Spanish police have arrested the Catalan region’s junior economy minister as part of a morning raid on several government offices in the run-up to an independence referendum, according to sources within the regional government.
Besides arresting Josep Maria Jove, police on Wednesday entered the local government offices of the economy, interior, foreign affairs, welfare, telecommunications and tax, the sources said.
Spain’s Guardia Civil police on Wednesday searched several headquarters in Barcelona of Catalonia’s regional government, a Catalan government spokesman said.
Al Jazeera’s Karl Penhaul, reporting from Catalonia, said the police are looking for any evidence of wrongdoing, “and evidence of support by the regional government for the October 1 independence referendum, which the central government has dubbed undemocratic and illegal”.
The operation comes amid mounting tensions as Catalan leaders press ahead with preparations for the independence referendum on October 1 despite Madrid’s ban and a court ruling deeming it illegal.
Catalan leader accuses Spain of “totalitarian attitude” and ”unlawful” arrest of officials.
Police were searching the Catalan government’s offices of economic affairs, foreign relations and the presidency, the spokesman said.
The operation comes a day after police seized a trove of documents related to the October 1 referendum from the offices of private delivery company Unipost in the Catalan city of Terrassa.
Pro-separatist parties captured 47.6 percent of the vote in a September 2015 regional election in Catalonia viewed as a proxy vote on independence, giving them a narrow majority of 72 seats in the 135-seat Catalan parliament.

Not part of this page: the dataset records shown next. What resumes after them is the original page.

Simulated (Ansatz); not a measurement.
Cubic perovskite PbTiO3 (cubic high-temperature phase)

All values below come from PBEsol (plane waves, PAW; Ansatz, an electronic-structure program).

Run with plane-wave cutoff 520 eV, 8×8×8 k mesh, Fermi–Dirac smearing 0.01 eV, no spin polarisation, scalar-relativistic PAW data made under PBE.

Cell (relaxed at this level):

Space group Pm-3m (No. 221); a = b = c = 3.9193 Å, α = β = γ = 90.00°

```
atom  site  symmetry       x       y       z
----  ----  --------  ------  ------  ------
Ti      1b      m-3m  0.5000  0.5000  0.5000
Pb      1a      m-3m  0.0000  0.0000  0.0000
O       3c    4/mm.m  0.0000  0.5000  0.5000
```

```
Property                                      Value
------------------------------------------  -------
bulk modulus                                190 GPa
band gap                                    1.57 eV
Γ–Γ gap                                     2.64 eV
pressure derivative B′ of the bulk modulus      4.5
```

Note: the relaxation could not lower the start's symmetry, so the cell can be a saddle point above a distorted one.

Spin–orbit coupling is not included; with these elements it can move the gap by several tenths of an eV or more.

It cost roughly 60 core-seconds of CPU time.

Spanish authorities on Monday took control of Catalonia’s finances to prevent funds being used for the independence referendum, a move that limits the region’s autonomy and puts in doubt the payment of thousands of public workers’ salaries.
Earlier, on Friday, the conservative government announced it would take over the payment of essential services and public workers’ salaries in Catalonia to prevent it from spending money.
Catalonia’s pro-separatist government challenged the measure in Spain’s Supreme Court but a court spokeswoman told AFP it was “in force” and would not be suspended while judges rule on its legality.
Spain’s regions pay taxes to the central government and are then given a quota to spend on healthcare, education and public infrastructure.
Catalonia, which is roughly the size of Belgium and home to around 7.5 million people, receives about 1.5 billion euros ($1.8bn) a month from Madrid to cover essential services.
About a quarter of Catalonia’s revenues comes directly from certain taxes which it collects itself as well as from university tuition fees.
To prevent the Catalan government from using this money, the Spanish government has asked banks to control all movements in the accounts and credit cards managed by Catalan leaders.
Opinion polls show Catalonia’s roughly 7.5 million residents are divided on independence.
A survey commissioned by the regional government in July showed 49.4 percent of Catalans were against independence while 41.1 percent were in favour.
Over 70 percent of Catalans want a legal referendum on independence to settle the issue.